So now you’ve read the run down of our first and second days at our first real hunter/jumper show, and you’re probably sitting on the edge of your seat with anticipation wondering, “what now? Will they make the jump (pun intended) to hunter/jumper land permanently? *gasp*”.
Let me end your pretend anxiety and say, probably not. However, I was thoroughly surprised to find that I did not see evidence of many stereotypes I had in my head of the hunter/jumper crowd, and that I would certainly be willing to enter a hunter/jumper show again, if only for a day rather than the weekend-long shebang.
Here are the overall Pro’s and Con’s I experienced over the weekend. In hopes that I won’t offend any hunters out there, keep in mind that this is a first real H/J experience for someone who has only done Dressage and Eventing for the last 10 years.

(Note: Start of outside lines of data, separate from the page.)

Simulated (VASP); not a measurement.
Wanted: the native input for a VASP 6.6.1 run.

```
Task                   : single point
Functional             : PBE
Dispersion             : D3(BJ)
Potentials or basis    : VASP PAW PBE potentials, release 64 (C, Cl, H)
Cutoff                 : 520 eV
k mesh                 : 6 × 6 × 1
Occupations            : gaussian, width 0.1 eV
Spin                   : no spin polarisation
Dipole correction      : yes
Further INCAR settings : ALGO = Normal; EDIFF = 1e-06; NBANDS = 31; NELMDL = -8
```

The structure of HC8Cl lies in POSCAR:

These trainers have obviously taken the time to school their students in proper warm-up ring etiquette, and it showed. Calling fences or inside/outside, as well as staying out of the way when standing, were all observed. Considering that I was warming up with people mostly half my age (yay 2’6″ classes!), this was all the more impressive. I feel like at any typical event I am the lone voice in the warm up arena and have been known to yell at more than one person for not calling out their warm-up fences. So, eventers, let’s get our act together.
I’ll be honest, I fully expected to see a bit of hunter/jumper princessness while I was here. Instead, I saw a lot of down-to-earth people and comraderie amongst the competitors.
Adding/scratching classes is awesome
Especially for people who can’t make up their minds (*cough* like myself, Sunday morning), this was a great feature to the show. The downside of course being that nothing can be scheduled down to the minute like at an event, but it still comes in handy.
Legit Jumper Courses
This was pretty cool to see. The level of difficulty was exactly what was expected, and I thought it was still fair throughout the different heights. It might have been neat to ride through a triple combination, but that’s about all that was missing from the courses. Thumbs up from me!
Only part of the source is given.